I’m not exaggerating; I distinctly remember games “called early” when we were losing 49-1 and 62-2. You wonder how a team could be so bad. And back then, I did, too. We were from an extremely small town (less than 500 people) but we played some teams from towns that weren’t all that much bigger. We practiced. We wanted to win. Yet we’d get into some of these games and just be blitzed. It would seem a miracle we got anybody out.
As the season went on, we actually did not lose every game, nor did we get annihilated in all of our losses. But we lost enough of the mega-blowouts that they are my predominant memory. You know how they say something may be bad at the time it happens, then later it becomes pretty funny in retrospect? Well, that happened for me with this softball team … but then there was another twist.
It seemed funny to talk about it sometimes in my 20s, because scores like 62-2 are so ridiculous. But then as I got a little older, it became “not funny” again, because I realized one big reason why we were so bad: We had very few examples of how to play well. Our coach was a dad who did the best he could, but he hadn’t played true competitive softball. I was a pitcher, and the summary of the instruction I got was: “Get it over the plate. Don’t walk people.”
I wasn’t taught any real mechanics on how to pitch.The coach didn’t know. My own dad didn’t know. None of the parents who came to the games knew. I was one of the oldest kids on this team, so we had no older teammates to teach us what they knew – if any such kids had even existed in my town. At the time, there wasn’t even a softball team at the high school team I would eventually attend.
If it would have occurred to me then, I might have asked my parents to get me a book on pitching and tried to learn from that. But I didn’t think of that then. I thought I was just “supposed” to know how and then do it with sheer willpower.
So we muddled through and came to the understandable conclusion that we were not good. In truth, we never had much of a chance.
Now, it’s a different story for the Pittsburgh Pirates … or for the Kansas City Royals. They are both in last place in their respective Central Divisions and already feel a sense of hopelessness even though we’re still in April and just a few weeks into the season. The Pirates have had a losing record the last 17 seasons. The Royals have had one winning record (2003) since the strike ended the 1994 season.

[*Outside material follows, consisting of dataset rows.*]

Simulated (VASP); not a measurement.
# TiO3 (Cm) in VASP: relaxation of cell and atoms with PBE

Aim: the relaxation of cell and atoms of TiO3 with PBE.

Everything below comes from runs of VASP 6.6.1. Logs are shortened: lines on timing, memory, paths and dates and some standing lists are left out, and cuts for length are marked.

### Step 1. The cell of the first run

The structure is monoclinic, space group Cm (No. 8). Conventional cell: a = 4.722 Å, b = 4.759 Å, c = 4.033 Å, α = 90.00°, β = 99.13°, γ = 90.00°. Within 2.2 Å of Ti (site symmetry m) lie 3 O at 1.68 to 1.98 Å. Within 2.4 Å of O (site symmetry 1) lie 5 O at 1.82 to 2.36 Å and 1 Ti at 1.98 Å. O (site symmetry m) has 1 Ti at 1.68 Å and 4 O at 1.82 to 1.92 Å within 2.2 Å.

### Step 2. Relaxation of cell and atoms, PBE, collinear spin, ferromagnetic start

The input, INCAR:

So, naturally, the players on these teams over the years perhaps have gotten to the point where they felt like they weren’t any good. But, of course, the truth is you have to be good just to make the major leagues.
Admittedly, when you reach that point, “good” becomes something much better than what it had been previously. But even so, the Pirates and Royals have had – and currently do have – at least some players who are truly “good” major-leaguers.
Yet both franchises seem long past the point of appearing to have any realistic chance at winning records. The economics of the sport have taken a toll, along with bad and unlucky decision-making.
When you’re a so-called small-market club, your margin for error is tiny. Whatever mistakes you make, you pay dearly for them. You can’t “spend” your way out of mistakes. And, of course, sometimes the decisions made truly don’t seem like mistakes … until a player gets injured or, for whatever other reasons, fails to perform as anticipated.
Baseball writers have devoted millions of words to why that sport has ended up in the predicament of having franchises that seem utterly hopeless. While I am biased, I don’t think there is any more astute sports writer than my friend and former KC Star colleague Joe Posnanski, now with “Sports Illustrated.”
Joe had the perverse luck, if you will, of (A) growing up a Cleveland Indians fan and (B) coming to KC at essentially the start of the Royals’ precipitous slide into the netherworld. Joe is a baseball savant like very few people who’ve ever typed on a keyboard, and yet somehow has ended up seeing an absurd amount of lousy baseball from teams he’s gotten to know inside and out.
On his amazingly great blog – Curiously Long Posts _Joe sometimes will take various journeys back into Royals’ misadventures of the last decade and a half. It’s somewhat like reading what a totally sane and good-humored person would write about his compulsion to attend family reunions despite knowing full well that numerous raving-lunatic relatives would be there.
Now, if you’re wondering if I’m going to tie all this back to women’s basketball somehow … well, of course I am. Joe’s most recent post is about an idea from one of his readers who suggests that the moribund Pirates and Royals ought to switch leagues to try to bring some sense of a “spark” to both franchises.
And while reading it, I thought, “You know, here’s a definite upside to the WNBA: There is a sense of real competitive balance.”
Now, MLB is an American institution followed by millions for more than a century; the WNBA is a niche league still finding its audience. I’m not trying to really compare anything about the leagues, except to say that sometimes I remind myself that even the “crown jewels” of the professional American sports world have their problems.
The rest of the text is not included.